OSHA and the Fatal Four
OSHA's construction standards (29 CFR Part 1926) address the leading causes of construction fatalities through specific requirements for fall protection, scaffolding, ladder safety, overhead protection, electrical safety, excavation and trenching, and crane and derrick operations. The "Fatal Four" categories responsible for the majority of construction deaths are: Falls (from scaffolding, ladders, roofs, and floor openings); Struck-by (from vehicles, falling objects, crane loads, and construction materials); Caught-in/between (trench collapses, equipment entrapment, and pinch points); and Electrocution (contact with power lines and unprotected electrical systems). When a construction accident falls into one of these categories, OSHA standards provide a detailed framework that attorneys use to establish what safety measures were required and whether they were absent.
Scaffold Collapses and Elevated Work Platform Failures
Scaffolding provides temporary elevated work platforms for construction workers — and scaffolding failures are among the most catastrophic and preventable construction accidents. OSHA's scaffold standard (29 CFR § 1926.450-.454) requires that scaffolds be designed by a qualified person, erected and dismantled under the supervision of a competent person, capable of supporting four times the maximum intended load, and equipped with guardrails and toeboards when six feet or more above a lower level.
Scaffold collapses are typically caused by overloading, inadequate bracing, improper base support, inadequate connections between scaffold components, or failure to repair damaged sections. Where a scaffold failure causes serious injury, the scaffold manufacturer, the scaffold rental company, the subcontractor responsible for erection, and the general contractor responsible for overall site safety may all face liability.
Crane Accidents and Critical Lift Failures
Construction cranes — tower cranes, mobile all-terrain cranes, and lattice boom crawler cranes — are among the most complex and hazardous equipment on construction sites. Crane collapses, boom failures, rigging failures, and loads struck by swinging crane loads are recurring causes of serious injury and death. OSHA's crane and derrick standard (29 CFR § 1926.1400-.1442) requires crane assembly/disassembly under qualified supervision, operator qualification and certification, pre-shift inspections, and specific clearances from overhead electrical lines. Crane accident investigations typically examine the crane's maintenance records, the qualifications of the operator and signal person, the lift plan for the specific lift, soil conditions under the crane, and compliance with assembly specifications.

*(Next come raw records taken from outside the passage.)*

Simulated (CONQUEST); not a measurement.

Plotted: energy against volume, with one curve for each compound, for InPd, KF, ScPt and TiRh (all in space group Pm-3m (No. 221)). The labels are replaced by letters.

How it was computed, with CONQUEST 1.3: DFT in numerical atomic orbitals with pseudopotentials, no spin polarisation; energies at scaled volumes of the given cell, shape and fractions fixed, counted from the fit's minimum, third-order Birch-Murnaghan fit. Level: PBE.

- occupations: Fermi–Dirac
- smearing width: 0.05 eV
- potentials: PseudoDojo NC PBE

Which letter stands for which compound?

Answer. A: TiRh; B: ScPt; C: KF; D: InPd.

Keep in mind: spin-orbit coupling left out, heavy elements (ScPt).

The General Contractor Liability Chain
On most commercial construction projects, a general contractor (GC) or construction manager (CM) has overall responsibility for coordinating the work of multiple subcontractors. Under OSHA's multi-employer worksite doctrine, the GC is a "controlling employer" with obligations to exercise reasonable care in preventing subcontractor workers from being exposed to hazards. In civil litigation, the GC's liability to an injured subcontractor worker may be established through: the GC's contractual safety obligations; its role in creating or failing to correct the specific hazard; its presence on the site and actual knowledge of the unsafe condition; and the degree to which it directed the work that caused the injury.
Property Owner Liability for Construction Accidents
In some circumstances, the property owner on whose land construction is occurring may also face civil liability for a construction worker's injuries. This is particularly true where the owner retained control over aspects of the work, where the owner knew of and failed to disclose pre-existing hazardous conditions on the property, or where the owner retained a safety coordinator or construction manager who exercised control over site safety. Some states — most notably New York through its Labor Law Sections 240 and 241 — impose non-delegable duties on property owners that make them strictly liable for certain construction worker injuries regardless of whether the owner directly controlled the work.